For a split second I did a thought experiment and pretended my wife asked me to have FWB. I immediately felt a surge of rage. Like imagining somebody slapping my kid in the face, and me not acting on it. I just can't relate to that one. Sorry, that's not terribly helpful to you. Anyway, counseling is definitely a good idea. The first few years of my marriage definitely got rocky at times. Lots of fighting. One morning I woke up and just started to sing the dumbest song you've ever heard. "It's Erin's Day, Erin's Day, happy day, it's Erin's day." Fucking stupid as hell. But it busted Erin up. And everything we did that day was exactly what she wanted. If she wanted to listen to Nickelback *cringe* and go frog shopping *cringe cringe* and afterward watch a soap opera *cringe cringe cringe* I'd do it with her, and put on a shit-eating happy smile the whole time. And the funny thing was that it wasn't so bad, because I could see her enjoying the patience and attention. And a week later she woke me up singing the same song to me. (Of course, not for very long because I quickly took advantage of the situation and otherwise occupied her mouth.) We don't really do those "days" anymore. They seemed to die away the less we fought and the happier we got. I don't miss them, in the same way I don't miss a crutch after a leg fully heals. But it's nice to know I still have it if things ever got rough again.

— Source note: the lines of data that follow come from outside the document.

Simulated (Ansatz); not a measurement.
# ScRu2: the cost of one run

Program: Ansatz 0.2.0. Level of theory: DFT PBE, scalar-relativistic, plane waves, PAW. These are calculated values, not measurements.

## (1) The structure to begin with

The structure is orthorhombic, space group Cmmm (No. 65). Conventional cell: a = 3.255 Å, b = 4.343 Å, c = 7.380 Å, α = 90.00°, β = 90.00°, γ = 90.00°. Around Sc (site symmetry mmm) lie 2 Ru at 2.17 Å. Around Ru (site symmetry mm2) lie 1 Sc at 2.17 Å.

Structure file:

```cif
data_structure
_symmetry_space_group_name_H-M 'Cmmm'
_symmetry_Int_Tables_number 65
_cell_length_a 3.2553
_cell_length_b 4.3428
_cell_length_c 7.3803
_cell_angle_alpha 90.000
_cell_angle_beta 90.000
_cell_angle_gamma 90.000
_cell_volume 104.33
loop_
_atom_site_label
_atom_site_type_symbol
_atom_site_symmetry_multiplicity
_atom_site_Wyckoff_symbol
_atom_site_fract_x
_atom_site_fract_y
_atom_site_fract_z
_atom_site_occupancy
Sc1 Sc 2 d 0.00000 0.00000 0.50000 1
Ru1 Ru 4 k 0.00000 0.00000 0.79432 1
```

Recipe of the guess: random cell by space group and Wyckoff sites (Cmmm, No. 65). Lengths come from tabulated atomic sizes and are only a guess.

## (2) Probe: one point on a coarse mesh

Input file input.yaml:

Wow, feel really weird talking about this in a public forum, but my wife and I have dabbled with FWB's situations in the past off and on so I can relate to what you're talking about here. I've been married 16 years now, and we were married at 19 so the FWB thing was kind of a way to work through the curiousities that are natural with being married so young. I can't begin to tell you a solution to your situation, but I can say that what my wife and I have both found is that the FWB thing is great for that initial burst of excitement that any new relationship brings, but ultimately it takes a greater toll on your marriage than it's really worth. I think what we've discovered (or maybe just I), is that what any person wants out of their marriage is to feel special. She will never change, as you won't. Compramise is an important trait to learn, patience also. Honestly, if you are having hurt feelings because she isn't acting as you had hoped she would when you married, as much as you may feel like you are being loving and caring towards her those feelings seep out in ways you don't realize. I wouldn't suggest counseling, I honestly think that makes the situation worse more times than not. Honesty will be key, but honesty in a loving way. Drop the FWB thing, and re dedicate yourself to making her feel number one in your life (with kids being 1a and 1b). I truely do notice a huge improvement in my wife and I's realtionship when I refocus my energy away from feeling sorry for myself that we aren't having as much intimacy as I may want to focusing on all the great things we do have. .... if it makes you feel any better, I can relate on almost all accounts as my wife is the high level VP type and I work manual labor 9-5, so I understand the "her being tired". Truth is, after 60 very stressful hours a week, she is tired and I've needed to adjust my expectations. But, it's worked... with compramise and patience Hope things work out for you!
IMO, the bottom line......in a nutshell: A man needs to feel respected by his wife A woman needs to sense security/commitment from her husband
The way I figure, if one's outward actions don't match up with his/her internal beliefs/motivations (i.e. hypocrites), it becomes an integrity issue......in other words, a matter or condition of the (being true to the) heart itself. Harder for me to explain.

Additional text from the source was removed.